In the upper reaches of the Earth’s atmosphere, the intense UV and X-ray radiation from the Sun bombards molecules and atoms, causing them to split apart. The resulting positively charged nuclei are called ions, and the free electrons are called…free electrons. These charged particles behave differently than normal neutral molecules, especially when it comes to how they interact with radio waves.
This process only happens in the upper atmosphere because the intense radiation from the Sun has a hard time reaching lower altitudes. But once you reach about 30 miles (about 48 kilometers) up, the proportion of ions jumps way up, and you’ve reached the innermost later of the ionosphere.

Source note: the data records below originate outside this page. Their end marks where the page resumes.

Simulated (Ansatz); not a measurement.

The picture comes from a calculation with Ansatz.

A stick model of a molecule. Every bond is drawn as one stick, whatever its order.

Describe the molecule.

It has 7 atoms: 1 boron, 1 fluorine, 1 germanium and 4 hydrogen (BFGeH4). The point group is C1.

There are several layers to the ionosphere, but each layer doesn’t have a strict boundary, and the layers change over the course of the day, over the course of seasons, and over the course of the Sun’s 11-year sunspot cycle.
The innermost layer of the ionosphere is called the D layer, and it stretches from about 30 miles (48 km) to 56 miles (90 km) above the Earth. However, the D layer only appears during the day, when the Sun is able to fully blast the dayside of our atmosphere.
The next two layers are the E layer, stretching from 60-90 miles (90-150 km), and the F layer, which goes from 90-300 miles (150-500 km). The E layer sticks around during the night, but is much weaker. During the day the F layer splits into two distinct layers.
The ionosphere has the ability to reflect and refract radio waves. This is very useful for global radio communications. Usually, the ability to send or receive radio signals is limited to the line of sight between the sender and receiver. Once you’re over the curve of the Earth you’re out of luck. But if you aim your radio signal up, it can bounce off of the ionosphere and reach your destination. This is how radio pioneer Gugliemo Marconi was able to achieve the first trans-Atlantic radio message in 1901.